Agent Prock:"Did you see the attacker?"

 

Rolando: "He was a black male, tall, thin, wearing dark clothes and a white sock."

 

Agent Prock:"And did you identify him?" (emphasis added).

 

Rolando:"As a black male.  Tall black male."

The question asked whether, in the past, Rolando identified the robber.  The questioner did not ask if she could identify him at the time of the hearing.  A transcript would not have allowed Allen to impeach Rolando's identification.

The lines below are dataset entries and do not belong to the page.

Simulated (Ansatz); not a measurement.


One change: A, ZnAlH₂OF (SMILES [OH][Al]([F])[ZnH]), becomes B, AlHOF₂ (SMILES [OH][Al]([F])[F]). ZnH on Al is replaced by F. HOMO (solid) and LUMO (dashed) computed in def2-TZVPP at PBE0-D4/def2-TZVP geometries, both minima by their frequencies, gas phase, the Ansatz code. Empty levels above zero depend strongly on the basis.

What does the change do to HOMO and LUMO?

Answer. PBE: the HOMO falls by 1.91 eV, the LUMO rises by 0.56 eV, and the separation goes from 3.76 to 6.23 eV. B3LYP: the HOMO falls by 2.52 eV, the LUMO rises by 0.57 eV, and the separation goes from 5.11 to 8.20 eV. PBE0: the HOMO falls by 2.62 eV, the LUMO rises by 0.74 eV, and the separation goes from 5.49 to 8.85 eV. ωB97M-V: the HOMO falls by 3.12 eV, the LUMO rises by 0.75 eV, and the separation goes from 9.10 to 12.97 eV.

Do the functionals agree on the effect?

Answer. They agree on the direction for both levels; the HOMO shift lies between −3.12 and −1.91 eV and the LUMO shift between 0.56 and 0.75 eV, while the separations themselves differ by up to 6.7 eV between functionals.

                        Allen's confrontation claim is premised on Tellier's testimony that, immediately after the robbery, his wife said that the robber had had a knife and had threatened her with it.  The trial court ruled that Mrs. Tellier's statements were excited utterances, which are admissible even if she were available to testify.  See § 908.03(2), Stats.  Prior to trial, Mrs. Tellier broke her ankle and her hip, and she did not testify.  Allen contends that because Mrs. Tellier traveled to doctor's appointments, she was sufficiently ambulatory to appear and testify; and thus, she was available.  When testimony is within a well-recognized exception to the ban on hearsay statements, however, the Confrontation Clause does not require that the State show the declarant is unavailable.  White v. Illinois, 502 U.S. 346, 354-56 (1992).  Consequently, even if Mrs. Tellier was an available witness, Allen's confrontation claim lacks merit.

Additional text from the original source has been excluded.